As time went on, she became less coherent, more vacant.  She would make eye contact when I spoke to her, but she wouldn't say much.  She still enjoyed mealtimes, but that was about all that remained of her personality.  Even then, I could get a smile (and sometimes a little giggle out of her) if I would lean over and give her 100 Kisses.  When I was a little girl, my mom used to do that.  She's lean over me and place her lips against my cheek and give me 100 Kisses - puckering her lips and making the kissy sound rapidly.  When The Boy was little, he would allow me to violate his No Kisses Please policy to receive 100 Kisses.  Given her child-like state, I decided to try it with Grandma.  It worked!  When it would come time to say goodbye at the end of a visit, each time I would lean over and give her 100 Kisses.  She'd giggle in (what I hope was) delight and her eyes would flash with love.  In that moment, I knew that she was still My Grandma.

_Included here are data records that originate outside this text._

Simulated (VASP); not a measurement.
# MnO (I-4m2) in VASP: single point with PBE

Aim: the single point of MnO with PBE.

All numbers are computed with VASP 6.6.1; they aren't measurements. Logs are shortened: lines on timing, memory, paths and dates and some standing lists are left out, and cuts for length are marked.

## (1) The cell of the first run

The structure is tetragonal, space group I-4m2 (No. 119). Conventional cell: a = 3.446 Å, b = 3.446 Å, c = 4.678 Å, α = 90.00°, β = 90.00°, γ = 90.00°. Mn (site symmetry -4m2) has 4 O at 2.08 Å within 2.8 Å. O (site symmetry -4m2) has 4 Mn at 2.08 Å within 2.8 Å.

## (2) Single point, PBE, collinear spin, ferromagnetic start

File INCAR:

As the years dragged on, her condition deteriorated.  Her mobility declined and she lost the ability to feed herself.   The time between my visits grew longer and longer.  I thought about her often, but seeing her there, in that state was wrenching.  It got to the point where I cried during the entirety of my visits with her.  As she began to lose her power to speak, she was reduced to moaning.  I recall very clearly sitting next to her bed after a visit.  I had given her 100 Kisses, but didn't get much of a response.  She turned to me and moaned, "Take... me... home..."  I put my arms around her neck, whispered, I wish I could and left as quickly as I could.  I made it past the nurses station before the sobs started.  It would be over a year before I could go back to visit.

I struggled with that decision.  I loved my Grandma fiercely.  She was an essential person in my life.  But that person sitting first in the chair, staring blankly into space and later laying in a bed unable to speak beyond a moan was not my Grandma.  My Grandma was solid and stocky with a thick armed hug and a warm smile.  She was a woman who loved children, black coffee and Chinese food, who loved to "go off" on adventures.  My  Grandma watched soap operas and daytime talk shows.  She made pound cakes and pizza puff and the best sausage balls in the whole world.  That was the Grandma I wanted to remember.

That Grandma was the Center of my Universe.  As long as I can  remember, she was a central person in my world.  When my daddy, her son, died much too soon, she stepped in to help care for me.  I spent many summer days at her house, playing with my cousins and watching "the Stories" on TV. When my mom had to rail against the injustice of being left a widow at 25, my grandma picked up  the slack.  She was always placid, always loving - no matter what was going on.  My whole life, she never failed to show up for me.  From the silly concerts and awards ceremonies of childhood to the more serious milestones of adulthood, she was there.  The image of her holding my week-old Boy is one burned into my memory.  Four years later, she came to visit The new baby Girl too, but already she was a changed person.  The harmless forgetfulness we jokingly blamed on cooking with aluminum had grown to something dark, menacing and ugly.  That darkness took her from me long before yesterday, and so in many ways, the final step was more relief than anything else.  Finally, her body could again be reunited with her mind.

When I got the news, I cried a bit. And then I immediately snapped into caretaking mode.  I called my Mom (because no matter how old you are, you never stop wanting your Mommy).  I called the ex to make sure the logistics for The Boy and The Girl were cared for.  I threw myself into the care of those Brownies I was camping with.  It wasn't until later, when everyone else was handled that I  had to take care of me.  At that moment, I had an overwhelming urge to reach out to the last person who had custody of my heart.  Despite the fact that we have not spoken in months now, and we will most likely never speak again, at that moment, I wanted nothing more than to turn to him to take care of me.

But that won't do.

This journey I am on has taught me that I can't escape the pain of this loss by slipping into the old habits of distracting myself from uncomfortable feelings.  Nor can I look to anyone else to shoulder this burden for me. It HAS to be me.  I will honor my Grandma by being the strong woman she helped to teach me to be.  I've often said that my Grandma was the Center of my Universe; she was the person who loved me best in the whole world.  I've learned enough to know that that, too, has to be me.  And so it shall be.

Goodbye Grandma.  I love you very very much.  Rest in Peace.